Australian Open champion Jordan Spieth believes his playoff win at Royal Sydney is the exact pressure test he needed to push on into 2017 and take his game to another level.
While it was two clutch par putts that saw Spieth join locals Cameron Smith and Ashley Hall in a three-way playoff on Sunday, a perfect tee- and second shot at the first extra hole pleased the American far more as he lifted the Stonehaven Cup for a second time.
With two wins earlier in 2016, Spieth had already enjoyed the kind of season any touring professional would be proud of.

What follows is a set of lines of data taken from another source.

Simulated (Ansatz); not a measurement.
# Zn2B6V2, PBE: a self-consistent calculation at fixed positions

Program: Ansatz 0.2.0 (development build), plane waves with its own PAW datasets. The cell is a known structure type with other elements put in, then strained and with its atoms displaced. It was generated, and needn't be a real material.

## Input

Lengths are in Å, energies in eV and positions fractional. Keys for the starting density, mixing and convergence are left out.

But he knows what a second triumph in Sydney could mean after he took the momentum of his 2014 Australian Open victory into the Hero World Challenge where he recorded a 10-stroke win, and then powered to one of the most memorable seasons on record.
"I hope to take this into a couple of weeks from now, improve on areas that need improvement and sustain what was solid," Spieth said Sunday evening.
"From there, then address what the goals are for the next year. I'm not exactly sure yet, that's normally what we do in the month of December is figure out what we're looking forward to in 2017.
"But I think a lot can be drawn back on 2014 into '15. So it's really nice to, again; the way we played the playoff I think is going to do wonders for me. I've been in a little bit of a stall hitting shots when they mattered.
"[At] Colonial, I saved myself with a lot of putts...to hit those two shots in there right where I wanted to hit them. And then to make the putt with it is really big going forward, and it's something I can draw on all next year is look back on the way this one was finished out."
Spieth has been constantly reminded of his meltdown at The Masters since it occurred back in April, and he was again asked about it after his victory at Royal Sydney.
While he didn't buy into talk the fashion in which the win came could help "bury" his Masters capitulation, Spieth said it augured well if a similar situation arose down the track.
"Yeah probably, it's kind of old news. Until I get back there [Augusta] again, I'm sure it will come back to me again there, I'll get plenty of questions about it then," he said.
"Yeah I still had clutch swings, I just had one bad one. I didn't hit the ball at all well that week and was still leading by four or five shots with nine holes to go
"But to answer your question, it's been kind of something that, it's very difficult to do. I mean you can't practice for being very nervous; you can't get on the range and say, 'okay, get nervous' -- it doesn't work that way.
"It just comes through experience and it just seemed that my tendencies were always to get underneath the ball and miss it right. And so I just committed to my swings the last couple of times today, in that playoff, and that is tough to do when the left's trouble because you think you're going to hit it left - it's uncomfortable. But they went right on line.
"Now I know that and I think that's going to do wonders going forward."